For CP Rail, hauling grain for export has been a losing proposition to the tune of $100 million in operational costs alone each year. Antiquated grain rates frozen by federal law nearly six decades ago are to blame.
Unless these artificial rates are repealed by the government, the railway will not be able to fund such major, and much needed, projects as the $300 million tunnel under Rogers Pass to meet increased commodity traffic, says Executive Vice-President W.W. Stinson.
TRAFFIC INCREASE
"The railways have coped with a pretty substantial traffic increase over the last 20 years. They've done very well," he said in a recent interview.
"But this thing is now coming to a crunch."
Mr. Stinson added: "We can not currently see a way to finance such a tunnel and we are going to reach capacity limitations west of Calgary by the mid-1980's unless some solution is found."
The proposed 8.9 mile tunnel under Rogers Pass, at a lower elevation than the existing five mile Connaught Tunnel, is the centerpiece of a major plan to expand CPR's mainline capacity between Calgary and Vancouver.
Annual volume on parts of this corridor has already reached more than 55 million gross tons, which is the measure of freight and rolling stock on the move. This figure is more than double the number of gross tons tallied in 1968.
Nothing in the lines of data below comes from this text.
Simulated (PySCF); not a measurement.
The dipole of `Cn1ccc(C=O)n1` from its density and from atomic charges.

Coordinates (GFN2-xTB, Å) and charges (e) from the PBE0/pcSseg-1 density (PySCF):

Mr. Stinson said the next one or two years are going to be "very, very critical" in determining whether the railways get enough revenue to finance expansion in time to meet future needs.
The most dramatic projected increase in commodity traffic is expected in coal. CP Rail expects to carry double the current annual 12 million tons by 1990. Substantial increases could also come in grain, potash, and other western traffic headed through the Rocky Mountains for export.
At present the railway has the capacity to handle 30 trains a day on its mainline between Calgary and Vancouver. In 1979, an average of 24 trains a day moved over this mainline and current forecasts point at 30 a day being reached in 1985. By 1990, 37 trains a day would have to be operated.
Mr. Stinson said the two completed double-tracking schemes and one in hand have to be coupled with the new tunnel and grade easement for west-bound trains running up the east slopes of the Selkirk mountains in order for CP Rail to be able to handle the projected growth in freight traffic.
But having the government pay the cost of the tunnel or offer interest-free loans without modernizing the present export grain rates will not solve the problem, stressed Mr. Stinson.
"All that would do is postpone the issue. It would not face up to our other capital requirements which have to be supported by a sound tariff structure."
"Directing government funds to a tunnel project would be a stopgap approach and we should not be doing that sort of thing. The government got into buying grain cars and is paying to patch up Prairie branchlines. These involvements should not be necessary. The railways can do the job if the cash incentives are there."
But even without the planned major expansion to meet the growing export traffic, Mr. Stinson said current losses experienced in hauling grain would become a threat to other commodities.
Rising fuel costs and other expenses would mean Canadian Pacific shareholders could no longer absorb such losses on grain. The end result would be higher rates for other commodities which would lessen their competitiveness on the world market.
Mr. Stinson expressed optimism that the government and the grain industry are approaching an agreement on how to get more money to the railways.
If a solution is reached in the near future, there should be no problem meeting growing transportation needs, he said.